1st Sunday of Lent A - Homily 3

Homily 3 – 2011 

Well, we’re racing! We’re into Lent – a time, not so much of penance as of conversion.  Conversion – change, opening to changing, hoping for change.  To change not so much behaviour (that will follow), but my ever-growing sense of God.  Lent is an invitation to keep searching, searching to know God, to break open my constricting ideas about God and to be drawn more deeply into Mystery.  But there is a problem – bigger than me.  There is an inertia - not of my choosing, a confusion – that has always been there – something getting in the way.

Today’s First Reading spoke colourfully of the serpent.  The Second Reading spoke of sin (capital “S” Sin).  The Gospel used the graphic image of Satan.  The serpent planted desire, and muddied the waters: You will be like gods.  Sin brought death – the negation of truly living.  Satan offered himself for worship! - sowing confusion.  It’s a confusion we inevitably fall for.  So easily we confuse God with Satan! (or, is it more that we confuse God with ourselves?)

Perhaps, we can’t avoid it.  How else can we get a sense of God other than by reflecting on our experience, or accepting the fruit of others’ conclusions?  The meanings I attach to words like father, like love, like justice, and particularly the feelings the words trigger, very much depend on my past and present experience – my history.  I can’t see anyone other than through my own filters.  I see God through my filters.

The Hebrew word Satan means Accuser in English.  It is so easy, so usual for us, to get things so terribly wrong that we see God, essentially, as the accuser – focussed, on the one hand, on our guilts, our shame, our sin, or, on the other hand, counting our merits or measuring our goodness.

Certainly, sin is bad for us – it destroys us; it eats into our relationships; and undermines our communities.  God wants to free us from that – just as God wants to free us from wanting to count on our own merits and goodness.  God is not into assessing but setting free.  Sin doesn’t get in God’s way.  It gets in our way.  Our turning from sin doesn’t change God’s attitude towards us.  It changes our attitude to God.  Merits don’t persuade God to love us.  God can’t love us any more.  God loves us relentlessly, always, unconditionally.  Those of you who are happily married – those of you whose love has matured – know that that is the way even human love works.  Am I right? Right enough, I hope.

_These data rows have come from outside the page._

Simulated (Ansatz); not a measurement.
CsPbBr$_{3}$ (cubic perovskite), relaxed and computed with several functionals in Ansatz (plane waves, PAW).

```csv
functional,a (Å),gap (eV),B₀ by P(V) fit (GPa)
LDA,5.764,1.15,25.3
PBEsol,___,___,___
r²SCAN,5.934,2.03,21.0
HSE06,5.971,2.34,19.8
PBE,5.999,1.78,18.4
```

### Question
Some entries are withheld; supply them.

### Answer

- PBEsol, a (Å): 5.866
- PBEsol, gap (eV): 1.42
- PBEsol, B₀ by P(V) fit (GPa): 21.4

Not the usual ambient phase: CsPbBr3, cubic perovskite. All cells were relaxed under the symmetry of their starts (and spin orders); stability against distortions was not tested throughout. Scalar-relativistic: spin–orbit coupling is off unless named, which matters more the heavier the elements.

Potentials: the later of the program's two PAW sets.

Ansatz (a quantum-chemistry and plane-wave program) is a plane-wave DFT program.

But life is an ongoing exploration into mystery, a moving beyond, a letting go – and I haven’t yet reached the end (and perhaps never will, even in eternity).  I’ll keep searching.  And that, to me, is what Lent is about – one more reminder to convert, to turn, to change and to go deeper. 

Today’s Gospel passage situates us in the days immediately preceding Jesus’ public life. He had just experienced that mysterious moment down by the Jordan river where John the Baptist had been at work. As if in answer to the plea made centuries beforehand by Isaiah: “Oh that you would split open the heavens and come down..”, as Jesus had come up out of the water, the “heavens suddenly opened” and Jesus saw “the Spirit of God descending … and coming down on him”. More than that, through the opened heavens a voice declared: “This is my Son, the Beloved; my favour rests on him”.

What might it have been like for Jesus to hear that supernatural voice say of him: “You are my Son. I love you dearly. You delight my heart”?

He needed time — time and space and stillness — to allow the message to sink deeply into his heart and mind. He went out alone into the nearby Judean wilderness to be with “the Spirit of God” that he had seen “coming down on him” back at the river.